Merinio incident

Interface does not load consistently

Major Resolved View vendor source →

Merinio experienced a major incident on February 19, 2021 affecting Web Application, lasting 3h 10m. The incident has been resolved; the full update timeline is below.

Started
Feb 19, 2021, 08:11 PM UTC
Resolved
Feb 19, 2021, 11:22 PM UTC
Duration
3h 10m
Detected by Pingoru
Feb 19, 2021, 08:11 PM UTC

Affected components

Web Application

Update timeline

  1. investigating Feb 19, 2021, 08:11 PM UTC

    We are currently investigating an issue where Merinio responds intermittently and sometimes does not load.

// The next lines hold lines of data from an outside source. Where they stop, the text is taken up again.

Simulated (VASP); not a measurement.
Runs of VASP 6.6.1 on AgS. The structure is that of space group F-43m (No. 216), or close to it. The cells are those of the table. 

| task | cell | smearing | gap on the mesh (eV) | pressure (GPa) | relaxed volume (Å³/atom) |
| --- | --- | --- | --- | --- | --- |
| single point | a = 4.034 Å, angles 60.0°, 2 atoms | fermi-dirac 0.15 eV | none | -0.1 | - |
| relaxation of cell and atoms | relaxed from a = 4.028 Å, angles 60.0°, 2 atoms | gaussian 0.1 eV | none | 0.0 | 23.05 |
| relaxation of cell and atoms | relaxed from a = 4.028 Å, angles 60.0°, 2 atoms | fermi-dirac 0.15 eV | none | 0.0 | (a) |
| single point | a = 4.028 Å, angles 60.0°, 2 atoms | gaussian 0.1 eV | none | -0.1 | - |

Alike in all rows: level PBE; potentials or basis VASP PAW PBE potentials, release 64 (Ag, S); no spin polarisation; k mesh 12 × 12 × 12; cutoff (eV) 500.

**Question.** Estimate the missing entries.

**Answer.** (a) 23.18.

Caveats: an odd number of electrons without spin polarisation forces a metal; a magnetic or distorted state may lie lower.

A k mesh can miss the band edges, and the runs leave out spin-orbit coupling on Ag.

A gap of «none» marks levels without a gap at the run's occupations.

  2. monitoring Feb 19, 2021, 08:36 PM UTC

    A fix has been implemented and we are monitoring the results.

  3. resolved Feb 19, 2021, 11:22 PM UTC

    This incident has been resolved, we will continue to monitor the situation closely.

  4. postmortem Feb 23, 2021, 10:32 PM UTC

    **Background:** On the afternoon of February 19th, 2021, our main API servers began exhibiting significantly elevated error rates coupled with extreme latency. This issue caused widespread unresponsiveness across our infrastructure for about half an hour, severely impacting user experience by preventing app loading and creating substantial delays in page transitions. **Root Cause Analysis:** The initial remedy involved expanding the capacity of our production cluster and rebooting several key services. A thorough investigation of the logs revealed that the request load on our systems had surged by approximately 3000%. This dramatic increase led to escalating latency, culminating in widespread request timeouts. The surge was traced back to a recent modification in the bulk edit tool within Merinio 2.0. This change inadvertently caused the entire user list to refresh on all logged-in devices for each user edit, as opposed to the previous setup where the list refreshed only upon page changes post-resource modification. **Immediate Response:** To mitigate the immediate impact, we have temporarily disabled real-time updates for changes executed through the bulk edit tool. Our team is actively developing a more optimized solution to handle such scenarios efficiently. **Impact:** This incident significantly disrupted operations for our users, leading to a degraded experience. We deeply regret the inconvenience and interruption caused to our users during this period.